Treasury raises borrowing by Sh25b after tax misses
The government has revised upwards its final borrowing targets by Sh24.9 billion to Sh720.1 billion to seal the budget deficit expected in the upcoming 2023/24 financial year.
National Treasury had previously placed the borrowing target at Sh695.2 billion in the initial draft estimates released last month but this has now been changed. The changes are largely influenced by the projected slight declines in revenue collection and increase in recurrent expenditure amid tight economic environment, further widening budget hole.

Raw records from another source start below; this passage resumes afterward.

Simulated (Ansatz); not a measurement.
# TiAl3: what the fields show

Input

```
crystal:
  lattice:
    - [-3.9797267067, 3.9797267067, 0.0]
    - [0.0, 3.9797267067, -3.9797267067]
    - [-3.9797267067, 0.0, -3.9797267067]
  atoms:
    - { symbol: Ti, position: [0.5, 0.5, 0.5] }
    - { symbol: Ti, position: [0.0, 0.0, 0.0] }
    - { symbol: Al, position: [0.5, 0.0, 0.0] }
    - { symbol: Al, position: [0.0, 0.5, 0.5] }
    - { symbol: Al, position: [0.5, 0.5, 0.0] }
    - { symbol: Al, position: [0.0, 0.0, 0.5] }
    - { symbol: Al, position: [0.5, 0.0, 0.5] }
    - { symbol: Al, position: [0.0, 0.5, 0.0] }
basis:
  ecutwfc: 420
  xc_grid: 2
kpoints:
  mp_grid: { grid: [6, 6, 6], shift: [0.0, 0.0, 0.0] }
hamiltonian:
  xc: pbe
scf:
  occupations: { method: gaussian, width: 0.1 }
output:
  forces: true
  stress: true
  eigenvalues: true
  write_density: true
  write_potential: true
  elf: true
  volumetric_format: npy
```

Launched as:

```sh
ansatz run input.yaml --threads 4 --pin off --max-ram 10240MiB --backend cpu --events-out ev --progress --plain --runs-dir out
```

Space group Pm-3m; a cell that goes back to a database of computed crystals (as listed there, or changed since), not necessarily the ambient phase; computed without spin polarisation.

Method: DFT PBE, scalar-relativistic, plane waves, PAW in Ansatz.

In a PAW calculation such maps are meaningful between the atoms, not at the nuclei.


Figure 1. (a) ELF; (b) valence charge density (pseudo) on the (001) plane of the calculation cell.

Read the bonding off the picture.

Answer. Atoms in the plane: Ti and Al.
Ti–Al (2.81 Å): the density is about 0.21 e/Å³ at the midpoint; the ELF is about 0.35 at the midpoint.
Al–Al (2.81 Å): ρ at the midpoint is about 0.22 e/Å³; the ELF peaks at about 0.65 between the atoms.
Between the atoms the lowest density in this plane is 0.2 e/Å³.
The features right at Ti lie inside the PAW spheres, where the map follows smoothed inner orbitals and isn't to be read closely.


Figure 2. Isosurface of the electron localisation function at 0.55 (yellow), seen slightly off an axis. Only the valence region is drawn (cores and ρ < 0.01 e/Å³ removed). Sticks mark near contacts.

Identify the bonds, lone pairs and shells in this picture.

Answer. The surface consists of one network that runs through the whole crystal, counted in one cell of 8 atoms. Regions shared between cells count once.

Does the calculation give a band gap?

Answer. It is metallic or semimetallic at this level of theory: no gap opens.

“As we finalise the budget for the FY 2023/24 and the medium term, I wish to emphasise that the economy is operating under tight fiscal constraints,” Chris Kiptoo, Principal secretary at National treasury said in the revised Budget Policy Statement (BPS) 2023.
President William Ruto’s administration will, however, incline to the domestic market to source the additional Sh24.9 billion in renewed loan appetite. External borrowing targets have been left unchanged at Sh198.6 billion in the final estimates.
Exchequer’s plan
This comes amid the exchequer’s plan to maximise concessional borrowing and retire commercial loans while seeking to lengthen the maturity of domestic loans in order to reduce public debt distress.
Concessional finance often comes in the form of loans, grants, and equity investments, and normally attracts below-market interest rates.
Kenya’s current domestic borrowing, mainly dominated by banks and pension firms investing in government papers, remains expensive due to untenable interest rates demanded by the investors.
“There is an urgent need to reduce over-reliance on external debt markets and instead shift the focus to depending and developing domestic debt market to assume more role in funding government borrowing needs,” treasury’s 2023 debt management strategy reads in part.
Interests payment for domestic debt tripled the level paid on external debt by end of December 2022 although their respective stocks are same, according to the treasury. The tightening of policies in the global markets has also made it difficult for developing countries like Kenya to access external capital to refinance maturing debt. But given the slight easing of market conditions, experts say Kenya is likely to revert to the foreign market after abandoning such plans in mid-2022.
Kenya has a $2 billion (Sh250 billion) Eurobond maturing June next year, which is likely to be refinanced through another external financing. “That is the only time I’m seeing them going back to the Eurobond market. They will have to refinance that one ($2 billion Eurobond) because it is a huge amount,” says George Bodo, market analyst at Genghis Capital Ltd.
It is expected that the domestic environment will support both the government borrowing agenda and the intense revenue mobilisation through taxes.
Revenue revision
Final BPS 2023 has already downgraded the revenue projection by Sh2.8 billion compared to the draft copy. The downward revenue revision comes despite the administration planning aggressive tax measures, compounded with tax base expansion, deploying technology to combat tax cheats, and hiking the current rates. But the struggle by Kenya Revenue Authority (KRA) to meet the collection targets already points to a rough ride for the country’s budget financing plans.